Fun with time zones and daylight savings
If you also want to host an online study group, remember that the internet is for everyone. I started in February and by now, our usual time has shifted by 1 hour for everyone who's region doesn't do daylight savings. Adress it in the first session so people will know in advance!
People love interactive examples
At first I thought they would be more effort for me to add to the slides, copy the link into the chat each time, switch tabs to share the example and then edit the awkward silences from when I waited for the participants to complete them out from the recording. But once you've been talking for 1.5h, you start to appreciate those tiny breaks. And the participants loved them!
GitHub is great, not just for code
Now I collect all links to session recordings, slides, materials, cheat sheets, and written recaps in one repository instead of scattered across event descriptions.
People will drop off
In the first few events, there will always be some dropouts. But the 20 people who stick around? They’ll stay until the very end. And that loyal core makes it worth continuing, because consistency builds community.
You have to promote your own stuff: People don't know what you are doing unless you tell them about it. Even a quick post copy-pasted on all platforms has an effect on how many people show up.

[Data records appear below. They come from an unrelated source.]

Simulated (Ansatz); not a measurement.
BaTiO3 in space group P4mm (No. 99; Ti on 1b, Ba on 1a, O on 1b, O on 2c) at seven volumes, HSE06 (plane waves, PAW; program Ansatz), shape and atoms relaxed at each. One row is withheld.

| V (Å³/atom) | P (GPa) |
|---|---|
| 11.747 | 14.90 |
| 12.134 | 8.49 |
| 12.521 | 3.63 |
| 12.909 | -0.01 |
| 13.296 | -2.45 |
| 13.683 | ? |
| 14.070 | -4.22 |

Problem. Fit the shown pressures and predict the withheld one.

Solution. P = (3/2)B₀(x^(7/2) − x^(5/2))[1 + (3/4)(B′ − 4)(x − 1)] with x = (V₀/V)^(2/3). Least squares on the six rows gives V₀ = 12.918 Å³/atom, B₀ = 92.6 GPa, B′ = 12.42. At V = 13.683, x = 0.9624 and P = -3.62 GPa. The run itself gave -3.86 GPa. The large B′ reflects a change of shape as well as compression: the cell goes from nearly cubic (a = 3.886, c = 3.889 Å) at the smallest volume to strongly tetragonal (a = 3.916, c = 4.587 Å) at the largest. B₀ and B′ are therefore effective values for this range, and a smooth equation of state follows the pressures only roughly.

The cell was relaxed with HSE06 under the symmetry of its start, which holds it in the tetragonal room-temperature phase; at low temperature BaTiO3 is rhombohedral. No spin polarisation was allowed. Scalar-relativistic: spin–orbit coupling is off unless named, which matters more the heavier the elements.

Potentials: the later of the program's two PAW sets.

The pros and cons of CC on YouTube
If you download a video, the Closed Captions option disappears. I didn't realize this for the first 4 sessions until a participant reached out. To fix this, I will reupload all sessions with Open Captions.
It takes so much more effort than you think.
Initially, I set the study group up for every other Friday only because I had calendar conflicts on some Fridays. Now I'm so glad I didn't make it weekly because editing and publishing materials from one session while already preparing for the next is time-consuming.